Sunday, August 1, 2021

Marshall Gittler - Central Bank digital currency to spell the end for crypto?

 Do the central banks have a digital master plan in place that will see them derail bitcoin and other cryptocurrencies before they have truly been established as a viable, decentralised alternative to fiat?


The supply of Bitcoin is limited, say its advocates, but new cryptocurrencies are springing up everywhere. 

Cryptocurrencies are crypto assets, not currencies, plus they are awkward to use and not safe (as some vaults have been hacked into), says Marshall Glitter. 


Questioning digital currencies

In my view, this development raises an existential problem for cryptocurrencies such as bitcoin: what will be the raison d’etre for cryptocurrencies once CBDCs become ubiquitous? Why would someone prefer to let Facebook’s Mark Zuckerberg look after their money rather than Fed Chair Jerome Powell or ECB President Christine Lagarde? And who would prefer to hold their money in an unsecured exchange like Mt. Gox, an entity that was hacked in 2014 while losing $460m in the process? Other crypto exchanges have collapsed due to outright fraud – Turkey’s Thodex exchange was taken offline after its founder absconded with $2bn in bitcoin-denominated client funds.

Indeed, why do bitcoin or other cryptocurrencies have any value to begin with? The key to that is their generic name: cryptocurrencies. Bitcoin and others have been promoted as a superior upgrade to managing a financial system, as opposed to ‘fiat’ US dollars and euros that are susceptible to debasing and devaluation by reckless monetary authorities. Early adopters and buyers are expecting greater demand in the future, but why exactly should demand increase?

One assumes it is because they expect people to use them for two of the three uses of currencies: a medium of exchange and a store of value.

The adoption of CBDCs is likely to dispel the illusion that cryptocurrencies are ‘currencies’ in the true meaning of the term and scuttle their aspired goal of becoming cash equivalents (see Fig 1). As many policymakers have pointed out, including former Bank of England Governor Mark Carney and Swiss National Bank President Thomas Jordan, cryptocurrencies are crypto-assets, not currencies. People are buying them simply in the hope of selling them at a higher price in the future. But if CBDCs occupy the niche in the financial sector that cryptocurrencies are expected to occupy, why should demand increase?

World Finance 


1 comment:

Ralph Musgrave said...

Marshall Gittler asks why anyone would want to hold crypto currency once CBDC is up and running. It’s possible people would find cryptos more attrictive than CBDC if cryptos are not properly regulated. In particular, cryptos would be attractive if they manage to play the trick which fractional reserve banks have played since banks first appeared, which is to suggest to depositors that their money is safe when it is quite clearly not because the banks’ assets consist to a significant extent to loans (which enables those banks to pay interest to depositors) and every bank makes silly loans at some point, at which point it cannot repay depositors their money.
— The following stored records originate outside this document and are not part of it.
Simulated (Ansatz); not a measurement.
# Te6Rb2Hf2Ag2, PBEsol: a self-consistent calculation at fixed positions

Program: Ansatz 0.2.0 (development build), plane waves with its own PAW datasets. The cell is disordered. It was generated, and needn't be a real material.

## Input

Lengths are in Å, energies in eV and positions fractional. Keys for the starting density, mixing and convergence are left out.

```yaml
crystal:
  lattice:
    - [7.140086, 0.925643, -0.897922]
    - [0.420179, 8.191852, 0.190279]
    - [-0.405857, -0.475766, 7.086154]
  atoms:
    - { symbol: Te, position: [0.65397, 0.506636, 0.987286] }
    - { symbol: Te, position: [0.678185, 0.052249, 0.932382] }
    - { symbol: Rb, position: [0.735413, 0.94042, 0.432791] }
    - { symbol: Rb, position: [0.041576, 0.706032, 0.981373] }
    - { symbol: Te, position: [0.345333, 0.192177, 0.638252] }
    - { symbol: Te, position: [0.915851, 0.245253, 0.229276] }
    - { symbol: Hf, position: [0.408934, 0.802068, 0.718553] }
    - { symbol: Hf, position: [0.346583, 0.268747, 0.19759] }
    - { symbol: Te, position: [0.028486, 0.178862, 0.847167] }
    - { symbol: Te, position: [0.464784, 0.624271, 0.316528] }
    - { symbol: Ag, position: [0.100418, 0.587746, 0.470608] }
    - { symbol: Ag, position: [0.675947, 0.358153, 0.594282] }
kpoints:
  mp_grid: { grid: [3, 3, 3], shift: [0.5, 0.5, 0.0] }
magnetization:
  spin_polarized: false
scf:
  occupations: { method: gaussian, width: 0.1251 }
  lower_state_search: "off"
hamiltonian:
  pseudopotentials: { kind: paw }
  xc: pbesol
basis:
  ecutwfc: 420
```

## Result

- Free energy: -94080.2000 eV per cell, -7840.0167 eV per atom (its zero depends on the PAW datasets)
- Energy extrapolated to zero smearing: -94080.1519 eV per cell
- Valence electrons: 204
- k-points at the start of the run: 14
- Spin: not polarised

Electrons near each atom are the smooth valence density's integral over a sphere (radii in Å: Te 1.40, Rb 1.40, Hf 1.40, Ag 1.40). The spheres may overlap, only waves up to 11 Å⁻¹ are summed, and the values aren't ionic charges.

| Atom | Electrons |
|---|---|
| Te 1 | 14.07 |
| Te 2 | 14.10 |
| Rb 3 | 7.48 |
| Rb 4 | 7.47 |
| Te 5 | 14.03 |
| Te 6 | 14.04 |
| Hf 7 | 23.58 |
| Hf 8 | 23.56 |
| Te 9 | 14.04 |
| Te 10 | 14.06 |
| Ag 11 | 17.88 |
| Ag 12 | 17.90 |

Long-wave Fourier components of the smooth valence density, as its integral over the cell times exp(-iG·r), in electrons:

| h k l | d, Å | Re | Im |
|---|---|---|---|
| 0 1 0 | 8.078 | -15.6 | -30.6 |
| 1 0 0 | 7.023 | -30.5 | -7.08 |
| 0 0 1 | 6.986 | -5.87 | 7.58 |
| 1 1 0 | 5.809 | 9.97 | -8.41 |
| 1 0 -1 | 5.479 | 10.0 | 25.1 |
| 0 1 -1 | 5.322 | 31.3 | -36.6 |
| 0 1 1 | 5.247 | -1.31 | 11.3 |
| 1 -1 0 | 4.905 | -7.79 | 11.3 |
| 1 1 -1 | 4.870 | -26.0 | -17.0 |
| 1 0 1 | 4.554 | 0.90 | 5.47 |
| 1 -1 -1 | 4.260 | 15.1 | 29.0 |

I.e. Cryptos should be forced to make it very clear whether they are 100% backed by reserves (i.e. base money) or not and they should be constantly audited to make sure that where they do claim to be 100% backed by reserves, that the reserves are actually there.

And what do you know? The latter is very much the basic rule of full reserve banking. I.e. the basic rule of full reserve is (shock horror) . . . . honesty!